In 2015, I was invited to Jordan by his Royal Highness Prince Hassan bin Talal. I worked on issues of empowerment, but I also got to understand a little bit about the terrorist group ISIS. I had the opportunity to meet, both in Nigeria and in Amman, people that have either entered or left ISIS, and people that are preparing to go in. The mothers were able to change it.

The world is a different place. Youth (some of our children) are bored. They are hopeless. They are fighting about their identity. I did some work with French Algerians living in France. They have no voice. They want to explore. They want to be creative. The economy has not made it any better because there is no employment. And then we have some half-baked preachers that take advantage of the interpretation and translation of religious texts. A text does not speak. We speak to it. So, we have some religious leaders, and they interpret or translate things in a different way and push our children into it.

In the four countries where I have worked—Nigeria and Jordan, and a little bit in Kenya and Yemen—the biggest trend is social media. One of the biggest challenges right now in fighting violent extremism is not only the recruitment, but the information that children get. You see two young people sitting here on the table talking on the cell phone. That is what they do daily. I have two teens, 19 and 15, and I have to remove the phone once in a while. Social media is a big deal in these issues of violent extremism.
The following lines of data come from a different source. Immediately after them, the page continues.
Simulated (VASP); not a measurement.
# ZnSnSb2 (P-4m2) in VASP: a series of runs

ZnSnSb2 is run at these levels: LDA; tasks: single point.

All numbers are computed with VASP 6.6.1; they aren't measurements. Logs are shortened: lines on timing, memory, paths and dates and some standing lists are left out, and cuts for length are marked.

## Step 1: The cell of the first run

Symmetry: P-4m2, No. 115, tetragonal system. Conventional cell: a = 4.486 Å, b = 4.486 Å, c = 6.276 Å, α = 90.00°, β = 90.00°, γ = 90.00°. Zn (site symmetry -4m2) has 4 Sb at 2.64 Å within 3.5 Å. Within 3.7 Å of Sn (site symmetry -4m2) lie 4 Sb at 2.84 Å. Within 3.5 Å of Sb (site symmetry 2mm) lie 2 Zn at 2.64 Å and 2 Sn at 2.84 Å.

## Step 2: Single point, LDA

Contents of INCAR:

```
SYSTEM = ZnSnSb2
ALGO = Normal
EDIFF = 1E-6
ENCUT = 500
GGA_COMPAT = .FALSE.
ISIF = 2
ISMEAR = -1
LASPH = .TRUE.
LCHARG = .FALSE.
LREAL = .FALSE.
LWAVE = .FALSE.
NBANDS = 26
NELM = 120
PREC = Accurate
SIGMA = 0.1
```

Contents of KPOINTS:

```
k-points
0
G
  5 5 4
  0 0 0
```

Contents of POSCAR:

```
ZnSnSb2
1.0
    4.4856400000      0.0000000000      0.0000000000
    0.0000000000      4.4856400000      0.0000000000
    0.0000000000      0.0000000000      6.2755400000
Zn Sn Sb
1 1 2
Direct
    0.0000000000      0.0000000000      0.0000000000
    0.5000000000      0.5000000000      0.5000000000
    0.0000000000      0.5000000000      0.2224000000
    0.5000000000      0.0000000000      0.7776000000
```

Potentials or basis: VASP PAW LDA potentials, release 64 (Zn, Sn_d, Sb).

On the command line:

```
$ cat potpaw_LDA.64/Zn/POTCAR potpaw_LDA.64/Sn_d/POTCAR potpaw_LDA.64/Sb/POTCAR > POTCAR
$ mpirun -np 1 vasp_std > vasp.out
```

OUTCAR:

So, where do we come in as mothers? Nobody knows a child like his mother. My mother will look at me on Wednesday and tell me that on Friday I will have some fever. Some of us that have children, we feel the same. And if you don't have, maybe you have cousins or you have adopted somebody. There is that connection. Across borders we share the same fear. We share tears. We don't share a common language—English or Arabic or what have you—but we share a lot of things in common. It is this commonality that has pulled us together as we steer youth away from violent extremism.

We ask ourselves, “What have I done wrong as a mother that my child has joined violent extremism? What can I do differently?” Mothers have the key to solutions for some of these difficulties we face with our youth. For us to be able to use the key to unlock the door, however, we must be at the table.

When I was working to free the girls kidnapped by Boko Haram, we had a lot of intelligence from the United States. You gave us drones. Israel gave us drones, as well as France and Britain and other military hardware as well.  Do we fight ideology and succeed with some of these instruments of power? I think in as much as the hardware is required, we need the mothers at center stage, and to have a mother-to-mother and woman-to-woman alliance. It will become our biggest strength as we move on. We can share creative and innovative practice and strategies. I'll give you one example in Nigeria and one example in Jordan.

While we were handling the case of the girls that were kidnapped, the Nigerian government arrested some of the Boko Haram people and kept them in a prison in one of the towns in the northeast. After a very long conversation with our committee chairman, I convinced him to allow me to travel beyond the government-protected safe zone. I really wanted to get to the villages of the prisoners’ families. We took the files of the police and the Nigerian Secret Security Service that identified who they were and who their mothers were. We got to the villages and were able to identify the mothers. We wanted to bring them with us. They accepted and we went to the prison.

Now, the Boko Haram prisoners had been arrested and kept for more than two years by the time we visited with them. At their age—25, 27—you don't go and hold your mother in my culture, but when they saw their mothers, they ran. The mothers thought the children were dead. The children thought the mothers had forgotten about them. One of the sons was so excited to see his mother that he fell on her lap and they were both crying. And the mother just looked at him and said “What went wrong so bad?” And he started talking about how he got involved with Boko Haram. Those in the intelligence service—even after torture and beating—didn’t get the information that a simple statement by the mother was able to extract. At that moment, I sat back and I said to myself, “The power within. The power of one. How do we use it?” So, that is my project now. How do we get this power at the table? How do we slow down violent extremism from the influence of the mother?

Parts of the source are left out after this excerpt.